President Joe Biden’s unwillingness to acknowledge the true nature of recent cyberattacks is undermining national security and making future attacks more likely.
Consider Biden’s strategy for dealing with ransomware attacks. These attacks involve hackers who steal a corporate or government entity’s information and/or lock an entity out of its own systems. The hackers then demand a ransom payment before returning control to the entity in question.
Unfortunately, while the Justice Department has seized some ransom payments after they have been paid, Biden seems happy to absolve foreign governments of responsibility for allowing attacks in the first place.
Take the example of this May’s Colonial Pipeline hack. Disrupting the pipeline’s operation, Russian-based hackers from the DarkSide group caused major disruption to East Coast energy supplies. But as the Washington Examiner reported at the time, these hackers aren’t criminals on the run. They are tolerated by the Russian government. Indeed, Kremlin security officials are cozy toward the hackers. They have good reason to be so. In return for tolerating ransomware attacks abroad, Kremlin officials get a slice of the ransom pie.
Biden must know this from his intelligence briefings. But rather than impose costs directly on the Russian government, the president begs Vladimir Putin to confront his hacker friends. Continuing cyberoffensive activities from Russian crime groups would appear to suggest that Putin is not listening.
Biden’s cyberattack naivete extends beyond Russia.
Consider the president’s reaction to this year’s Microsoft Exchange hack. Confronted with the Chinese Hafinum group’s vast penetration of Microsoft email accounts, Biden explained that he would not impose sanctions on Beijing. He says that wouldn’t be right because Beijing was not directly responsible for the Microsoft Exchange hack.
Once again, Biden engages in a painful evasion of reality. Contrary to the president’s waffling, the intelligence community knows that Hafinum operates under the authority of the Chinese state. Xi Jinping’s regime should have faced a price. Instead, it got a free pass.
The costs of Biden’s willful ignorance and innocent weakness are significant. Biden is allowing adversaries to believe that they can attack America without consequence. Our adversaries pretend that their deniable hacker servants have nothing to do with them. Biden simply takes them at their word.
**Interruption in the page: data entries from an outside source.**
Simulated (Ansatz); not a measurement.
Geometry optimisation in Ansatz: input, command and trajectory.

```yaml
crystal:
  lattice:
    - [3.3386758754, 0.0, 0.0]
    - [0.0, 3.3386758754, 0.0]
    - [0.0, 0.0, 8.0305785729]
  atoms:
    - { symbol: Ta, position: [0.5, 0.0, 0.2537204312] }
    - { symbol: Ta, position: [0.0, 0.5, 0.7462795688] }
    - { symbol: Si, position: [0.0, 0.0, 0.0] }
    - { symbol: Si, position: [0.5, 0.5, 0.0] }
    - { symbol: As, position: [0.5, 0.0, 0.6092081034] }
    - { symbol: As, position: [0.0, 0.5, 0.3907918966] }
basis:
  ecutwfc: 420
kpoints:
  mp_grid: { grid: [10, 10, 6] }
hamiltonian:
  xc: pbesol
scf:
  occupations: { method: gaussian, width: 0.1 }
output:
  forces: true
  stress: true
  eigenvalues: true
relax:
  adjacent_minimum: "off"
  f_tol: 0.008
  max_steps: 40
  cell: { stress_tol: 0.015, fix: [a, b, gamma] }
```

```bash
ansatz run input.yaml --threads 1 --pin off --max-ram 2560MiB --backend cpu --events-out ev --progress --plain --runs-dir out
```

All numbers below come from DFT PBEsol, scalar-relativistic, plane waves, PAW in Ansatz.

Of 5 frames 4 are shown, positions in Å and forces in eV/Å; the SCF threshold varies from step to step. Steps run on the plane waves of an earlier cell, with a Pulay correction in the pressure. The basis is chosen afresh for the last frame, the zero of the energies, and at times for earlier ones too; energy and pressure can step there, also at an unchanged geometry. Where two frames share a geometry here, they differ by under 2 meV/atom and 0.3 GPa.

There is a better way to address this profound challenge to American security and civil society.
As the Trump administration showed, one of the more effective means of defending against cyberattacks is to take the offensive. Facing Russian cyberaggression back in 2019, the Trump administration directed the National Security Agency to penetrate Russian utility networks. The NSA then left breadcrumbs to show just how far and wide its intrusion effort had been. The Trump administration also responded aggressively to Chinese cyberoffensives by targeting servers used by Chinese hackers. The intended message: If you want to play games in cyberspace, we’re ready to win. Does this more assertive approach work?
Well, it certainly bears noting that the most disruptive ransomware attacks have occurred under Biden and not Trump. The incumbent should reconsider his cyberdefense strategy. It is defective.